Tonight the Discovery Channel will air the season finale of the highly popular and quite controversial reality program Street Outlaws, bookending the series’ second season. For the uninitiated, the show features the heavy hitters of the Oklahoma City street racing scene and their menacing machines as they battle one another for supremacy on their top ten list.
Following the series’ first season, which premiered in June and ran through early July, we shared with you a brief look at the ratings pulled in by the then-new show, comparing it with the NHRA’s television numbers in a story that proved to be rather popular with the curious viewers out there. With that in mind, we’d be remiss if we didn’t follow that story up with a look at how the second season stacks up to the first.
You may recall from a recent Wolf’s Word column mention of the NHRA’s growing television woes, pointing out that their viewership numbers declined for the third straight year, with an average of fewer than 400,000 homes (and a 0.3 rating) tuning in for the Mello Yello series race-day telecasts on ESPN and ESPN2, and less than 300,000 for the Saturday qualifying shows.
Street Outlaws, however, has seen its numbers grow during its second season.
In it’s premiere season, the gearhead reality program was one of the top primetime cable shows on Monday nights, pulling in an average of about 1.5 million viewers and a 0.6 rating amongst the coveted 18-49 demographic. The second season, which premiered on December 2nd, climbed over 2.2 million viewers on December 31st (and garnered a combined 3.4 million on that night between the 9 p.m and 10 p.m. time slots), and averaging, in our non-calculated estimates, 1.7 to 1.8 million viewers on average and a 0.8 rating. Viewership has ranged from a low of 1.23 million to the high of 2.2 million, which consistently places it among the nights’ top cable programs and competitive with many other popular primetime cable shows.
…the ratings prove once again that real cars and personalities they can relate to are what today’s viewers are interested in seeing.
Certainly, it could be argued that some of this increase comes down to timing, with more viewers hunkered down in front of their televisions in the quiet winter months than during the busy months of June and July, but it bears repeating that, in many ways, this great disparity between Street Outlaws’ numbers and that of the NHRA (well over four times the viewers) is a reflection of where the average ‘car guy” and “car gal” is going for their automotive-themed entertainment.

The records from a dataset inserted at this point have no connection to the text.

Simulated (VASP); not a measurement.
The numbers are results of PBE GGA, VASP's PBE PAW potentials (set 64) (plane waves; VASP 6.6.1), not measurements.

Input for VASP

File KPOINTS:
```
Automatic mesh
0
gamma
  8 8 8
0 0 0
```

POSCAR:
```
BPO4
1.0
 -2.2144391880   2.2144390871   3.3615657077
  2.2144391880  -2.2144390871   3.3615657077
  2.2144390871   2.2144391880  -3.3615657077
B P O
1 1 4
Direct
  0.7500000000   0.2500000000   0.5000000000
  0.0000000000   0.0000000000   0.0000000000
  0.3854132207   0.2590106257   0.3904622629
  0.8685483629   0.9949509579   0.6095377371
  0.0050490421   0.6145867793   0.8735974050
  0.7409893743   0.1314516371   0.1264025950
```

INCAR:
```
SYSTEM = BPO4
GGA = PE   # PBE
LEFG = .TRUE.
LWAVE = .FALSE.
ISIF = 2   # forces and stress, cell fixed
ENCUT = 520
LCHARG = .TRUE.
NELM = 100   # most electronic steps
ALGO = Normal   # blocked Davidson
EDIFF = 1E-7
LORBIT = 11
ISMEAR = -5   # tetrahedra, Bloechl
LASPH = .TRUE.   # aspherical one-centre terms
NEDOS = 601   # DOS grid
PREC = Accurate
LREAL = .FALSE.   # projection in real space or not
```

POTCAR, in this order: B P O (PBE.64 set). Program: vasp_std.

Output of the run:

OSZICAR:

It’s true that reality programming like Street Outlaws features manufactured drama that’s been fine-tuned in a production department before ever reaching the airwaves — a luxury that same-day and live telecasts of a motorsports event don’t have. Nor is a same-day weekend event and a weeknight primetime program an apple to apples comparison. But those facts aside, the ratings prove once again that real cars and personalities they can relate to are what today’s viewers are interested in seeing, and that suit-wearing race series officials, race promoters, and marketing types ought to be taking notice.